Prosecutors were considering today whether seven men accused of plotting mass murder on board transatlantic aircraft should face a retrial after a jury failed to reach verdicts.
Three of the men were convicted of conspiracy to murder yesterday - but the jurors could not agree over prosecution claims that they intended a wave of suicide bombings on flights from Heathrow Airport to North America.
UK counter-terrorism officials felt it was the strongest case ever brought in a British terror trial and were astonished at the jury's indecision, according to reports.
There were suggestions today that the US may have forced the British authorities to move against the men - who were under surveillance - sooner then they wanted.
In early August 2006 Pakistani security services detained a man allegedly linked to the plot, reportedly at the request of American agencies.
Peter Clarke, the retired head of Scotland Yard's Counter Terrorism Command, said British officials had to act in response to this arrest.

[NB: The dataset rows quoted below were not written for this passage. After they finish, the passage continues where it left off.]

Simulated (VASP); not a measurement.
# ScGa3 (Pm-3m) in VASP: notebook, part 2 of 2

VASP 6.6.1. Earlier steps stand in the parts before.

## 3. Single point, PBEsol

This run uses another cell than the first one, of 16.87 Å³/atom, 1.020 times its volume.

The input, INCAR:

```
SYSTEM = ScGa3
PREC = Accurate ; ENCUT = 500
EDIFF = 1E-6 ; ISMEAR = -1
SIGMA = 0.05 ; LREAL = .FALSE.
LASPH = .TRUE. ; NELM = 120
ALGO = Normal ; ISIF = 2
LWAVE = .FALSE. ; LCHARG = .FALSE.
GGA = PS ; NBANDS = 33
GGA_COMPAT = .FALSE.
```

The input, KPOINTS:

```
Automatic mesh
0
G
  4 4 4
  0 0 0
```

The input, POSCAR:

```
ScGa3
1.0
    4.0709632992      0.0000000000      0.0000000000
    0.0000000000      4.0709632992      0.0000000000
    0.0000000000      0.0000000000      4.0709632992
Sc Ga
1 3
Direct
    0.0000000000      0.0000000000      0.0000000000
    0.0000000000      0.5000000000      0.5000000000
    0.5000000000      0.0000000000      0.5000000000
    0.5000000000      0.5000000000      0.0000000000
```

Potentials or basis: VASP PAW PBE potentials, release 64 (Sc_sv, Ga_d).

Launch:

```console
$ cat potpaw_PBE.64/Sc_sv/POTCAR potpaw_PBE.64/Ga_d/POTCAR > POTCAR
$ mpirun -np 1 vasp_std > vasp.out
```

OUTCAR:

Writing in The Times, he said: "On the evening of August 9, 2006 I was told that a man connected to the British terrorists had been arrested in Pakistan.
"This was not good news. We were at a critical point in building our case against them."
Mr Clarke said Scotland Yard decided "in a matter of minutes" to move against 20 suspects, fearing that they could destroy evidence or panic and mount a "desperate attack".
Conservative MP Patrick Mercer, the former shadow homeland security spokesman, told the BBC's Newsnight: "(The suspect), as I understand it, was arrested at the behest of American agencies in Pakistan at very short notice and without telling the British intelligence agencies, without giving them very much warning of what was going to occur.
"As a result of which, a number of operations against our enemies inside this country were not executed to the level that we would have wished.
"There wasn't as much evidence gathered, for instance, as people wanted.
"And, as a result, I know for a fact that a number of military agencies felt that, with more consultation, they would have been able to get more evidence and that actually a number of their operations came close to being compromised."
He added: "What seemed like a very open-and-shut case clearly is not.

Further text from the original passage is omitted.